| The PostgreSQL 9.0 Reference Manual - Volume 2 - Programming Guide
by The PostgreSQL Global Development Group Paperback (6"x9"), 478 pages ISBN 9781906966065 RRP £14.95 ($19.95) Sales of this book support the PostgreSQL project! Get a printed copy>>> |
5.9.2 Base Types in C-Language Functions
To know how to write C-language functions, you need to know how PostgreSQL internally represents base data types and how they can be passed to and from functions. Internally, PostgreSQL regards a base type as a “blob of memory”. The user-defined functions that you define over a type in turn define the way that PostgreSQL can operate on it. That is, PostgreSQL will only store and retrieve the data from disk and use your user-defined functions to input, process, and output the data.
Base types can have one of three internal formats:
- pass by value, fixed-length
- pass by reference, fixed-length
- pass by reference, variable-length
By-value types can only be 1, 2, or 4 bytes in length
(also 8 bytes, if sizeof(Datum) is 8 on your machine).

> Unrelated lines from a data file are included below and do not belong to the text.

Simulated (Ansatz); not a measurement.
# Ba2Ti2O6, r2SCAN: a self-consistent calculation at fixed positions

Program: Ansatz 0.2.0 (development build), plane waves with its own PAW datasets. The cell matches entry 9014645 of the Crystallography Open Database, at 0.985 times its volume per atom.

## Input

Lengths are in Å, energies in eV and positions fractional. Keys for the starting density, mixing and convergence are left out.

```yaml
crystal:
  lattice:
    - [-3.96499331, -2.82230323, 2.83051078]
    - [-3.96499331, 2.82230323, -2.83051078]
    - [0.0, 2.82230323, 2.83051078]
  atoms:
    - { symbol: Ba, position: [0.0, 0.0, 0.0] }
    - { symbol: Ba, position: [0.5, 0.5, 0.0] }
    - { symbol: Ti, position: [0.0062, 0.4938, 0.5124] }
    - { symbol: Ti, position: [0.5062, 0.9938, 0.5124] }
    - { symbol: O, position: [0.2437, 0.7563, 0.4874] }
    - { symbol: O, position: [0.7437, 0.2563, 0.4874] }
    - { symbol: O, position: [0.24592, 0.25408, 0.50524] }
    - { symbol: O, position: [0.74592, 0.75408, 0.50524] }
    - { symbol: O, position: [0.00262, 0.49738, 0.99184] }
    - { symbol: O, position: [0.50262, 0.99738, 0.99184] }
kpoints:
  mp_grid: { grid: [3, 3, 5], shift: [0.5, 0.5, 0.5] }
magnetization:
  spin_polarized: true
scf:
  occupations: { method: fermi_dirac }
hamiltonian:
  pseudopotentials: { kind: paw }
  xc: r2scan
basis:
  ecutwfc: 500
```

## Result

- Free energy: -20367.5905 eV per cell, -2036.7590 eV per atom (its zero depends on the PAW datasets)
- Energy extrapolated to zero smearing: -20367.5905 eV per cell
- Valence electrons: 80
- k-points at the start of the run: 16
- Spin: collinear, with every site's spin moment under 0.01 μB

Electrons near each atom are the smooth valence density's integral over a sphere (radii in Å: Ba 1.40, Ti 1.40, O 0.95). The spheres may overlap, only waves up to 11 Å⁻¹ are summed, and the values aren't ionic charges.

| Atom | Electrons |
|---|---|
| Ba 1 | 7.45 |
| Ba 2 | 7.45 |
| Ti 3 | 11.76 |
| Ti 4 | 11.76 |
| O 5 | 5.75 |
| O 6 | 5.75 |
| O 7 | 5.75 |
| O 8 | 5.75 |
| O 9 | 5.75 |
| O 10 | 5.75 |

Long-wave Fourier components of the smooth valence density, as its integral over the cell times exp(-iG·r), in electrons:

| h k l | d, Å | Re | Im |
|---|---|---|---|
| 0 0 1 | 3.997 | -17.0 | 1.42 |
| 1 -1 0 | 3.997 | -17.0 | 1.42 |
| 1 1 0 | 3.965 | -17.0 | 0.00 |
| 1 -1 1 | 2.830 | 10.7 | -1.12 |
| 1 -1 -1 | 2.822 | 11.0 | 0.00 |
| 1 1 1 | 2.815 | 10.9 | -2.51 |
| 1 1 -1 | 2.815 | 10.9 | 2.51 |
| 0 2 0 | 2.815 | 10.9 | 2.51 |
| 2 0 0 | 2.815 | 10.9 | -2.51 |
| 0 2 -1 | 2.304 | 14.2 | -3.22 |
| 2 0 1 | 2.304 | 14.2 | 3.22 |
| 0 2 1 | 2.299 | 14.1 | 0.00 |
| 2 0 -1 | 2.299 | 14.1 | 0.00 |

You should be careful to define your types such that they will be the
same size (in bytes) on all architectures. For example, the
long type is dangerous because it is 4 bytes on some
machines and 8 bytes on others, whereas int type is 4 bytes
on most Unix machines. A reasonable implementation of the
int4 type on Unix machines might be:
/* 4-byte integer, passed by value */ typedef int int4;
On the other hand, fixed-length types of any size can be passed by-reference. For example, here is a sample implementation of a PostgreSQL type:
/* 16-byte structure, passed by reference */
typedef struct {
double x, y;
} Point;
Only pointers to such types can be used when passing
them in and out of PostgreSQL functions.
To return a value of such a type, allocate the right amount of
memory with palloc, fill in the allocated memory,
and return a pointer to it. (Also, if you just want to return the
same value as one of your input arguments that's of the same data type,
you can skip the extra palloc and just return the
pointer to the input value.)
Finally, all variable-length types must also be passed by reference. All variable-length types must begin with a length field of exactly 4 bytes, and all data to be stored within that type must be located in the memory immediately following that length field. The length field contains the total length of the structure, that is, it includes the size of the length field itself.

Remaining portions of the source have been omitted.